Run chaos experiments using Chaos Mesh

We already discussed how to set Chaos Mesh in an environment and create a token to log in, we are discussing running Chaos experiments on a microservice application using Chaos Mesh. Chaos mesh supports various experiments like DNS Fault, Pod Fault, Stress Tests, and Network Attacks to test our environment or project. We can explore some of the experiments. Chaos Mesh supports both local and Kubernetes.

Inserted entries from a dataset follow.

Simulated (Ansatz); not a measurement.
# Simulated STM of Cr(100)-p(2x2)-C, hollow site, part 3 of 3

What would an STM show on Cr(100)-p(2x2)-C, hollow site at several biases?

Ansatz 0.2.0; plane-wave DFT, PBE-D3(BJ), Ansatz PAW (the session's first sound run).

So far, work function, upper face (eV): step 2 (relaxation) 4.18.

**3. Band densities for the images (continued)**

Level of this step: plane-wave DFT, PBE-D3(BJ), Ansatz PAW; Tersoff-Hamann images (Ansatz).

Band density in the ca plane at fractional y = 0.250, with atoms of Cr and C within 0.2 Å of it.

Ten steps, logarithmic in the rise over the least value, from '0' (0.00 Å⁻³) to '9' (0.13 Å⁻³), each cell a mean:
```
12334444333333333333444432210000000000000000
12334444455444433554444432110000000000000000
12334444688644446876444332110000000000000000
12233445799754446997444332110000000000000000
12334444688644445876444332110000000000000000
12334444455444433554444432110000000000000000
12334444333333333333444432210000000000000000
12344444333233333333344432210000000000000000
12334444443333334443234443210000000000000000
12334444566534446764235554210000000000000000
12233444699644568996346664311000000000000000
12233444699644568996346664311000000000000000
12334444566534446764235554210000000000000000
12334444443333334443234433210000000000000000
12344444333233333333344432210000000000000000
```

Chaos Mesh provides 3 major services

Workflow
Schedules
Experiments

Workflow

A Chaos workflow combines Chaos experiments and application status checks, facilitating complete Chaos engineering projects on the platform. These workflows allow a series of Chaos experiments, expanding the impact scope and failure types. Post-execution, easily monitor the application's status via Chaos Mesh, deciding on follow-up experiments

Schedules

Schedule multiple experiments to chaos the project and experiments will run for specific durations at set time intervals. Customize experiments for different microservices.

Experiments

Similar to scheduled experiments, this is a one-time experiment. You can reload or replicate the same experiment from a previously completed one.

Type Of Chaos experiments

The following the chaos experiments provided by Chaos Mesh

Pod Chaos : Simulates failures within Pods, including node restarts, persistent unavailability, and specific container failures.
Network Chaos : Simulates network issues like latency, packet loss, disorder, and network partitions.
DNS Chaos : Creates DNS failure scenarios like domain name parsing issues and incorrect IP address returns.
HTTP Chaos : Simulates HTTP communication failures, such as HTTP communication latency.
Stress Chaos : Simulates CPU race or memory race.
IO Chaos : Simulates application file I/O failures, including delays, read, and write failures.
Time Chaos : Simulates time jumps or time-related exceptions.
Kernel Chaos : Simulates kernel failures, like application memory allocation exceptions.
AWS Chaos : Replicates AWS platform issues, like node restarts within AWS infrastructure.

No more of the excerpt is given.